Published: Tue, October 21, 2008 @ 12:00 a.m.

By Guy D’Astolfo

Ken Blair focuses on making craft beers at the downtown landmark — not on operating a brewpub.

YOUNGSTOWN — Ken Blair is bringing beer-making back to Youngstown.

The Youngstown police officer will launch Rust Belt Brewing Co., a small-capacity, craft-beer company, in the next few weeks in the B&O Station building. Distribution plans are already in place, so the beer should be in area bars and retail outlets soon after.

Blair is in the process of making minor structural changes in his leased space as required by the state, in order to obtain a license.

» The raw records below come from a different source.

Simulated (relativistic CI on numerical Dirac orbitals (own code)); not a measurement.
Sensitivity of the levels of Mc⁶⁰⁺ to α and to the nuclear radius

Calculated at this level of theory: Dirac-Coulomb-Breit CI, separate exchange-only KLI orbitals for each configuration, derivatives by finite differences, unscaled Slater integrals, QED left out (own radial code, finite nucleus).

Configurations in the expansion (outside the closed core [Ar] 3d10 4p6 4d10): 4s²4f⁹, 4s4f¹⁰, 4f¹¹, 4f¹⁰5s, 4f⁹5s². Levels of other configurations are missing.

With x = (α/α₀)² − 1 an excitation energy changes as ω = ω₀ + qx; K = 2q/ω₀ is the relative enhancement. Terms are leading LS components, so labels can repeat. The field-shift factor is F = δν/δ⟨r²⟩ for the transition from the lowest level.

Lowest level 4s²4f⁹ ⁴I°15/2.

Youngstown has been home to several breweries in its history, including Smith Brewing in the late 1800s, Youngstown Brewing in the early 1900s and, most famously, Renner Brewing, which began in the late 1800s and closed in 1962. More recently, B&O Station Brewing, a craft-beer maker, was located on the site of Rust Belt Brewing until it closed in 2004.

Blair appreciates a well-made brew. His love for the fermented beverage bloomed in the ’90s while he was stationed in Germany with the Army.

When Blair returned to the states in 1996, he brought with him his newly acquired taste for the high-quality beer of Germany. He settled in Youngstown where he became a police officer and took up home-brewing as a hobby.

He got kind of good at it. Now he’s taking the next step.

“When I first started thinking about starting a brewing company, I talked it over with people,” he said during an interview in front of the fermentation tanks at his B&O Station site. He got encouragement from his friends, including Nick Rosch, who is a brewmaster at Penn Brewing in Pittsburgh. “Nick said, ‘If you can brew beer this good in your house, you can do it in a bigger environment.’ It’s actually easier in a brewery, because it’s a more controlled environment and there’s less chance of spoilage.”

Blair is leasing half of the ground floor of the B&O Station, including the same brewing equipment that has been in place since Ohio Brewing Co. — which owned B&O Station Brewing — closed. He’ll be using the same 10-barrel capacity brewing system (one barrel equals 31 gallons).

Blair made it clear that he is a first and foremost a beer-maker and is not interested in opening a brewpub. He will occasionally open the bar-restaurant portion of the B&O on a rental basis and provide live music — and beer — for an adult crowd. But the risk involved in such a venture makes it an option he’s not focusing on, at least not initially.

Brewpubs were once all the rage, and the Youngstown area had a few, including B&O Station Brewing. But Blair doesn’t want to depend on the failure-prone restaurant business to keep his venture going. “The demographics aren’t here right now to support a brew pub,” he said.

Instead, Blair plans to take advantage of the rapidly growing craft-beer market.

He has contracted with Ohio Wine, a wholesale distributor, to get his bottled brews in stores, and has also obtained agreements from quite a few bars to reserve a tap for his draught beer. He mentioned the Boxcar Lounge, the Royal Oaks, University Pizzeria and the Draught House in Youngstown, and Quaker Steak and Lube and Barry Dyngle’s in Austintown.

“My business model would be Great Lakes Brewing in Cleveland, or Dogfish Head Brewery in Delaware,” he said.

The first brew scheduled to pour from his tanks will be Rusty River Irish Red, a full-bodied beer with the sediment left in. “The sediment will give it a nostalgia, and it’s actually good for you,” said Blair. “There are nutrients in it.”

Future products will include stouts, blond ales and India pale ales, as well as seasonal brews.

His long-term goal is to convert the whole building into a brewery and increase capacity.

Blair, a California native, is a busy man. He’s the father of two teenagers, with another baby on the way. His wife, Jillian, works in Maryland, and he does a lot of traveling to see her. He is a full-time Youngstown police officer and is also studying information systems at Youngstown State University.